(Trying again with paragraph breaks. B-b )
Back in 1973 I made it to my first NCC (the AFIPS National Computer Conference - the annual big industry shindig in those days). At that time Moore's law was quite the buzz. Memory chips were still following it, but complex function chips were starting to fall off from the straight line on the log graph.
At that time there were a few microprocessors out. But it was far before the stage where you could put a microprocessor on every device control card. Most such functions - including the "glue" around the microprocessors themselves - were constructed of small-scale integration chips. Support chips were starting to graduate from things like four independent gates, a couple flops, or a multiplexer per package. But chips were essentially all still being designed by silicon manufacturers. A few might have been done under contract with companies designing boxes. But most were based on the semiconductor companies' marketing departments' guess at what would be wanted a couple years in the future.
I realized that one explanation for the shortfall might be that, as the complex function chips became larger, the engineering of more of the circuitry was moving from the system designers - including the garage and venture-financed startups - to the semiconductor manufacturers. This reduced the number of engineers on the job and their connection to the needs of the final products. Further, it changed the incentives on the engineers, making them more conservative (since they needed to keep an established company in business rather than take risks to establish a new venture or product).
There was a panel with several of the silicon companies that discussed the problem. Come the Q and A session I brought up the above, and proposed a solution: That the silicon companies license their design tools to the system designers and build the chips THEY design. That way the complex-function engineering, along with its risks and costs, could be moved back to the ventures, while the silicon companies could concentrate their engineering on what they do well - improving the process. And I asked whether any of their companies would consider such an approach. (I thought of it as a "silicon breadboard", but I don't recall actually using the term in the question.)

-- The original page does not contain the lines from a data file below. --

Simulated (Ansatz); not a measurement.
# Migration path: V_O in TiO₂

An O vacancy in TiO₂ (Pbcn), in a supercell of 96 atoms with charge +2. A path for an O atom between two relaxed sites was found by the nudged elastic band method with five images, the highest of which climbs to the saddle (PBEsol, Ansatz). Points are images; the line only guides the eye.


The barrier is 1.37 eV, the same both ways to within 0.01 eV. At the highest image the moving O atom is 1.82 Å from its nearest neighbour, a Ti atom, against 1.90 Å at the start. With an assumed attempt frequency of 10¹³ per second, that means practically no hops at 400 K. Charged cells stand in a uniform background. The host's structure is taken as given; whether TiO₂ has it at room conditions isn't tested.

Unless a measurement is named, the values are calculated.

At least three of the companies' representatives - Mororola, Intel, I forget who else - said that there was no way they would ever do such a thing. (The Motorola guy was quite emphatic about it.)
And the guy beside me gave me his card and suggested I interview with him. (He was from Signetics, which was already doing a mask-programmed gate array chip which the customer could customize. I DID interview with him - and to this day I kick myself for not taking a job there. It would have gotten me out to Silicon Valley 12 years earlier, two years before both the release of the Altair 8080 and the founding of the Homebrew Computer Club. B-b )
A few months later that year, IBM announced they'd make their design tools available to customers and would fabricate chips under contract. Over the next couple years several other manufacturers followed suit. One of them transitioned from custom silicon design to tool licensing as a business and several others started up just to do tools. For a while it was known as the "silicon foundry" system. Now it's ASIC (application specific integrated circuit) design, there are standards for the major design languages, and a whole ecosystem of manufacturers of chips and of computer-aided design tools for all stages of the process.
And ASIC design is what I do for a living since I went back over to the hard side of the force in the early 1990s.